Thursday, March 26, 2009

I don’t really love books that are chiefly a romance, so when I first saw The Morning Gift by Eva Ibbotson – which sounds like a romance when you read the back – I immediately put it back. But when I saw the same book again I decided I might give it a try. I am really glad that I did because the book is so much more than just a romance.
It is about a young woman, Ruth, who lives in Vienna with her family during World War II. The beginning of the book takes place before Hitler took over and the happy times when Ruth is younger serve as contrasts to the horrible events of the war that happen later in the novel. When Nazis move into Vienna, Ruth’s family flees to England, but Ruth is trapped in Vienna because she doesn’t have a visa (which is a problem because she is partly Jewish). Ruth’s fiancée, an aspiring pianist, is trapped in Budapest, so he is prevented from even traveling to Vienna to be with Ruth.
Ruth’s father, when they still lived in Vienna, was a fairly famous professor of paleontology and he had a colleague, Professor Summerville, who had come to stay with Ruth’s family when Ruth was younger. Luckily, Professor Summerville finds Ruth in Vienna and comes up with a plan to bring her safely to England: he will marry her so that she will be connected to an English citizen on her passport and they will get the marriage annulled as soon as possible in England.
After the marriage, Ruth finds her family living close to the poverty line in London and she promises herself not to tell her parents of the marriage; she just plans on getting the marriage annulled and then marrying her fiancée as soon as he arrives from Budapest. As the months progress, a series of very unfortunate events and some things that might have been able to be prevented, Ruth still remains married to the Professor.
At the end of the novel, things turn out for the better and the reader is left with the thought that they just finished a fluffy romance. But looking closer at the events in the book, it becomes more apparent that along with the main plot, there is a history lesson tucked into the main story.

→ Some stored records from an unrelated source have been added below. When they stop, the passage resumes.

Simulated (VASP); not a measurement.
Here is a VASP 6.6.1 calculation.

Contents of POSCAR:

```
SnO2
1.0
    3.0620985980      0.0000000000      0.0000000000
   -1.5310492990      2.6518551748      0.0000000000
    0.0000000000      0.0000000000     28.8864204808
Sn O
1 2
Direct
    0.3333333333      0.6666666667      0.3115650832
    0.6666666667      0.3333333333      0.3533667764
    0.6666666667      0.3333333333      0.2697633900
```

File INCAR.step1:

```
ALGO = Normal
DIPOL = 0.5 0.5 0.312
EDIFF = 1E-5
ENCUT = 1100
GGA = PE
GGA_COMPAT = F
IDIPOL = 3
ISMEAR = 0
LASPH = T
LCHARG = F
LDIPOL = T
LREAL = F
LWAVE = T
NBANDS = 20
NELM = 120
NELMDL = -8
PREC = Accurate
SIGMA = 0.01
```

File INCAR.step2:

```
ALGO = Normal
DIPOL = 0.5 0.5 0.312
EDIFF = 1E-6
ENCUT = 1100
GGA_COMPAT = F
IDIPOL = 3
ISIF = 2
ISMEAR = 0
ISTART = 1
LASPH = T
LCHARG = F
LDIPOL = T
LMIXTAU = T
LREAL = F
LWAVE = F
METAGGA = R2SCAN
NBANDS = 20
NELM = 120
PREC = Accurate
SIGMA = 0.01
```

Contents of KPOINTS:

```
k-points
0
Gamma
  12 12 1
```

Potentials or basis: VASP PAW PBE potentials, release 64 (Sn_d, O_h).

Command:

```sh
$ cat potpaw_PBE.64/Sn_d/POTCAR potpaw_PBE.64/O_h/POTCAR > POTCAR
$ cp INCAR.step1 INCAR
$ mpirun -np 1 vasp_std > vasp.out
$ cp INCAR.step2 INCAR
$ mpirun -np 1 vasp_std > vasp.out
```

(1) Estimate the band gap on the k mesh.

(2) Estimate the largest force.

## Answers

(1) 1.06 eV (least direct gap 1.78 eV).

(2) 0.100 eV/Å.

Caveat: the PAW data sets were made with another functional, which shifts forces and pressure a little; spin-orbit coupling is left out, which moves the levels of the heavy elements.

When Ruth is still trapped in Vienna and the Nazis move into the city, the signs of violence and of a dictatorship become evident: swastikas are hanging off buildings, people that were once considered upstanding citizens suddenly turn up missing because they have been sent to a camp, and even Ruth’s fiancée is sent to a camp. Ruth’s family goes from extreme wealth to being crammed into a small apartment with other people they hadn’t previously known and Ruth is so accepting of everything that had happened to her.
This book was very educational and enlightening for me because it depicted an accurate picture of what life might have been for a family fleeing from Hitler’s oppression and it showed how different classes and races of people dealt with world War II.